Mark L. Johnson

Publication Date


Document Type



Change, as John Dewey observed, is a basic fact of human experience. We are temporal creatures, and the situations we find ourselves in, the situations that make up the fabric of our lives, are always evolving and developing. The omnipresence of change throughout all human experience thus creates a fundamental problem for law, namely, how can law preserve its integrity over time, while managing to address the newly emerging circumstances that continually arise throughout our history? If, following one extreme, we think of law as fixed, static, and univocal in its content, then law runs the risk of losing its relevance to the new conditions and problems that face us each day. However, the opposite extreme-that law is completely malleable-is equally untenable, for that would make law nothing more than a tool of those in power. Our problem, therefore, is how law can be both stable and capable of growth.
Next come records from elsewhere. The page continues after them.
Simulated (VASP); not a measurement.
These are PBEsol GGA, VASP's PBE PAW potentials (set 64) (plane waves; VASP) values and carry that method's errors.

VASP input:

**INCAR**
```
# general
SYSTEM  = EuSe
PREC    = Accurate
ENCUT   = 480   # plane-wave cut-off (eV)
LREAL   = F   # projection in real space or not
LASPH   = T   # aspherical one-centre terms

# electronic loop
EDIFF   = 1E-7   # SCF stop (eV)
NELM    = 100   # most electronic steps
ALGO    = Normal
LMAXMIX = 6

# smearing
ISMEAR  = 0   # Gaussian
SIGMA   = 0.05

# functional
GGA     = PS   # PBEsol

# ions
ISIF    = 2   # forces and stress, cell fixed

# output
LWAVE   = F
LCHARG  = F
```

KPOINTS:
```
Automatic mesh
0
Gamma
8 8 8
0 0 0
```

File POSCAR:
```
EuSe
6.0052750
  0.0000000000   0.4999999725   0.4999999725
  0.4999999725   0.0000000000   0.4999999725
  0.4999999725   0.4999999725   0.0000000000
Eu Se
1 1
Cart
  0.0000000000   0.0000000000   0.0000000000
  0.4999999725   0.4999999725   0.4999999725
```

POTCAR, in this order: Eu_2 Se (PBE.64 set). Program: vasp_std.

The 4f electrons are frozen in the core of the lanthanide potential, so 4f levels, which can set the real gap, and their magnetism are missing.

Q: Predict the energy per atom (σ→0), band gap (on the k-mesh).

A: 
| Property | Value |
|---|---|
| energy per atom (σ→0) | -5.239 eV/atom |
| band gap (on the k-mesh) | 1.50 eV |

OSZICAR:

I believe that part of the answer to this foundational question is beginning to emerge from recent research in the cognitive sciences. Human law is a many-splendored creation of the human mind, that is, of human understanding and reasoning. The primary business of the cognitive sciences is to study empirically how the mind works. Therefore, cognitive science ought to give us insight into the nature of legal concepts and legal reasoning.

Even though the "cognitive science of law" is a very recent development, its potential for transforming legal theory is substantial. However, most people do not believe that the cognitive sciences are theoretically rich enough, and sufficiently non-reductionist in character, to do justice to the depths of legal understanding. This prejudice is based, I suspect, on the fact that people tend only to know about what I call "first-generation" cognitive science, which grew out of work in the 1950s in computer science and artificial intelligence and assumed views of meaning and thought that came straight out of early information processing psychology, analytic philosophy of mind and language, and generative linguistics. I have to admit that this type of cognitive theory has almost nothing to tell us about the nature of law because it has turned out to tell us very little about how the mind actually works.